US court rejects bid to immediately restore travel ban

Appeals court denies justice department's request to immediately reinstate President Donald Trump's immigration ban.

    A US appeals court in San Francisco has denied an emergency motion filed by the justice department to reinstate President Donald Trump's halted immigration ban. 

    The decision from the US Court of Appeals for the Ninth Circuit means that the ban will remain frozen throughout the weekend, and that a decision on a further request to restore the ban will be put off until at least Monday afternoon. 

    The justice department filed an appeal on Saturday to reinstate an executive order barring citizens from seven mainly Muslim countries and temporarily banning refugees, even as travellers raced to enter the country while the ban was lifted.

    The appeal aimed to reverse a federal judge's Friday order that lifted the travel ban, warning the decision posed an immediate harm to the public.

    "Appellants' request for an immediate administrative stay pending full consideration of the emergency motion for a stay pending appeal is denied," the late-night appeals court order stated.

    The court asked those legally challenging the ban - the states of Washington and Minnesota - to provide documents detailing their opposition to the Trump administration's appeal by the end of the day on Sunday.

    The justice department was given a deadline of 3pm (23:00 GMT) on Monday afternoon to supply documents further supporting its position. 

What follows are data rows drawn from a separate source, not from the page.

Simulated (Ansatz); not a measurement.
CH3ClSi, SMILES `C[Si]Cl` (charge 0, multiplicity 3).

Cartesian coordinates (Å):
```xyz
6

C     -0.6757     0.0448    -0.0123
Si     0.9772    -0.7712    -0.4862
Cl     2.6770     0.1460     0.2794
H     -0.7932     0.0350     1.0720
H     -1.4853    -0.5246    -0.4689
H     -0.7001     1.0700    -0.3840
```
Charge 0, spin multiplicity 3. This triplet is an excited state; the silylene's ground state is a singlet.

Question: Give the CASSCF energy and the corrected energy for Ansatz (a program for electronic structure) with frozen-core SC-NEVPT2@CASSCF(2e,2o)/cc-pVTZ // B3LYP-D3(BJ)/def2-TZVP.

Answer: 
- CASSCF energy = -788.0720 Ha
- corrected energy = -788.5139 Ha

    OPINION: The US Muslim ban and the story of my Iraqi father

    The state department said last week that up to 60,000 people had their visas revoked as a result of Trump's ban, although a justice department lawyer put the number at closer to 100,000.

    The restrictions on all refugees and travellers from the seven countries went into effect a week ago, wreaking havoc at airports across the US and leaving travellers trying to reach the country in limbo.

    The political backlash for Trump has been equally severe, with the order driving numerous mass protests.